I found this book on Goodreads this morning after reading one of Bernard Jan’s blog posts and it sounded like a must read. As a person who has many pets, I sometimes think about what it’ll be like when the time comes to let them go. I wonder when, how, and what sort of choices I’ll have to make. In this book, the author tells his whole story about what his cat Marcel’s last 3 days were like interlaced with memories of the past. He writes about the effects of losing a best friend for himself and his family.
At multiple times I cried and could feel his emotions. He expresses what he’s feeling physically, his thoughts and emotions, everything so raw and real. Despite the sadness, I love the way this author writes.
“And wherever I go, whatever I do, I will try to let you also feel a touch of the world through which we will walk together. I’ll be your eyes. My heart will beat for you. My lungs will soak up the scents of the seasons, and the music from the radio will lull us to sleep together.”

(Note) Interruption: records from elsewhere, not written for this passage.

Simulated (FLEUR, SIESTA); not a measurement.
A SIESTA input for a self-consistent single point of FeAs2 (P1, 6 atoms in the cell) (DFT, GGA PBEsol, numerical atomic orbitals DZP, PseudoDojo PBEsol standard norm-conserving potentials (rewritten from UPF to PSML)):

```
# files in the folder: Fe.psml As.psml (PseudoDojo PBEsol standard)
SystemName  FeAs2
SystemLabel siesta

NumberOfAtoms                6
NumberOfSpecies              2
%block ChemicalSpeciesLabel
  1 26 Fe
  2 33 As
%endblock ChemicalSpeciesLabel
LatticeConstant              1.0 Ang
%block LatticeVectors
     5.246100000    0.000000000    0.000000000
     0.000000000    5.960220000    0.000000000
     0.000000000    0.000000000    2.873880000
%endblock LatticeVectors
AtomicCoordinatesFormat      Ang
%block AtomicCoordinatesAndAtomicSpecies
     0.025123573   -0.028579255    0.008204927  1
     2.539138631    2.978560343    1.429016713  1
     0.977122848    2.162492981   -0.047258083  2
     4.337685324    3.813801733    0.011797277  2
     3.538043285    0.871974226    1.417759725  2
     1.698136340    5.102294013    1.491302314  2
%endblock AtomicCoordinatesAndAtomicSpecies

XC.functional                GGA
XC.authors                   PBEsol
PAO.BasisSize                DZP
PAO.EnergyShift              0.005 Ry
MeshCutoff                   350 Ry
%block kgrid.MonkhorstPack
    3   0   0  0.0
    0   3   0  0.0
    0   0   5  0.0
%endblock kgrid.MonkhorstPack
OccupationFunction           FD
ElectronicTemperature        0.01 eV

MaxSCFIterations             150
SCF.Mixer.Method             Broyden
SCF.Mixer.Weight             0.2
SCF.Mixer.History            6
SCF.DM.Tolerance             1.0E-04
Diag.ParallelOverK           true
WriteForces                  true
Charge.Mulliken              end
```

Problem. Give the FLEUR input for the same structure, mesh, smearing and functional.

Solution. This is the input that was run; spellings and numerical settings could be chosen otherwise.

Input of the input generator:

At first, I wasn’t sure about the additional ending. I felt like the fact that it was a true story meant that it should end the way the real story did, but it was unique that the author included an alternative ending for those that wanted a different outcome.
The events Bernard Jan experiences are something no pet owner wants to endure. Every once in awhile you read a book by an author and you wish you could give him a hug. This is that book…
If you’re a Kindle Unlimited Member, you can read this for free! For everyone else it’s only $1.99 right now on Amazon.
I told the kids to let you both out. It was a busy day and I had no time for anything. I was a little stressed and hadn’t managed my time very well that day.
I’m not sure how much time went by, maybe ten or fifteen minutes, but I realized you weren’t in the house. I realized that I forgot you guys were even outside.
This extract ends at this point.